NEW DELHI: Even as debates rage on regarding film and television content with the government admitting complaints regarding vulgar advertisements on TV are received regularly and addressed, Ministry of Information and Broadcasting (MIB) has said there’s no move yet to regulate TV content via an existing body.
Dwelling on the Central Board of Film Certification (CBFC), its recent run-ins with films producers on alleged censorships and a proposed restructuring of the certification body, Minister of State for MIB Rajyavardhan Rathore has said government doesn’t propose to regulate TV content via CBFC.
Rathore made these observations regarding CBFC and TV content regulation in Parliament last week
Holding forth on CBFC, the minister admitted that a restructuring report by the Shyam Benegal Committee was “under examination”, but added the government had not received any formal complaint/representation from the Indian film industry regarding the functioning of CBFC.
Rathore told Lok Sabha (Lower House of Parliament) late last week that differences in opinion relating to certification of individual films do exist between the producers and the Board. Such cases are dealt with in accordance with the provisions of the Cinematograph Act 1952, he added.
The existing system under the Cinematograph Act, 1952 provides the requisite checks and balances as far as certification of films is concerned. Periodical reviews by expert committees are undertaken. Sufficient provisions for addressing grievances of film producers with regard to film certification exist in present regulations, the junior MIB minister informed fellow parliamentarians.
A review committee under noted film-maker Shyam Benegal was constituted by MIB some time back. The committee has given its report suggesting some radical changes in the CBFC’s functioning and role.

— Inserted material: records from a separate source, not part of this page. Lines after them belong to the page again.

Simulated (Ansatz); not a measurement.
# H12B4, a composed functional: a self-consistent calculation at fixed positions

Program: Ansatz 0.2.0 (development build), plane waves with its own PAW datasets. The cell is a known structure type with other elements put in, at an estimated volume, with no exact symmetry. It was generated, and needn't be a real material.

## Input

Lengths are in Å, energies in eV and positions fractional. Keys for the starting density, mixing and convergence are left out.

Complaints regarding vulgarity in TV ads
A total of 49 complaints – four in 2016 – for vulgarity in advertisements on television channels were reported to MIB since 2013.
In most cases, advisories were issued to TV channels concerned, but there were a few cases where the channels had to run apology scrolls or were forced to shut down for a fixed period.
There were also two instances of advisories to all channels in these years.
According to figures available with MIB, there were 26 complaints in 2013, nine in 2014, eleven in 2015 and four so far this year.
Only Manoranjan TV, FTV, and NTV have figured thrice in these years for broadcast of vulgarity in advertisements.
Under existing regulatory framework, all programmes and advertisements telecast on TV channels and transmitted/retransmitted through cable TV networks and DTH platforms are required to adhere to the Programme and Advertising Codes prescribed under the Cable TV Networks (Regulation) Act, 1995.
Action is taken suo-motu as well as when violations are brought to the notice of the ministry.
These codes contain a whole range of parameters to regulate programmes and advertisements, including provisions to address content of obscenity, vulgarity and violence in TV programmes and advertisements.
Information from the Electronic Media Monitoring Centre (EMMC) and other sources like an Inter-Ministerial Committee (IMC) are collated on prima facie violation of the Programme and Advertising Codes for the MIB to pursue the matter.
Government said directions to the States have been issued to set up district-level and State-level monitoring committees to monitor content telecast on cable TV channels. These are recommendatory bodies, which function to aid and assist MIB.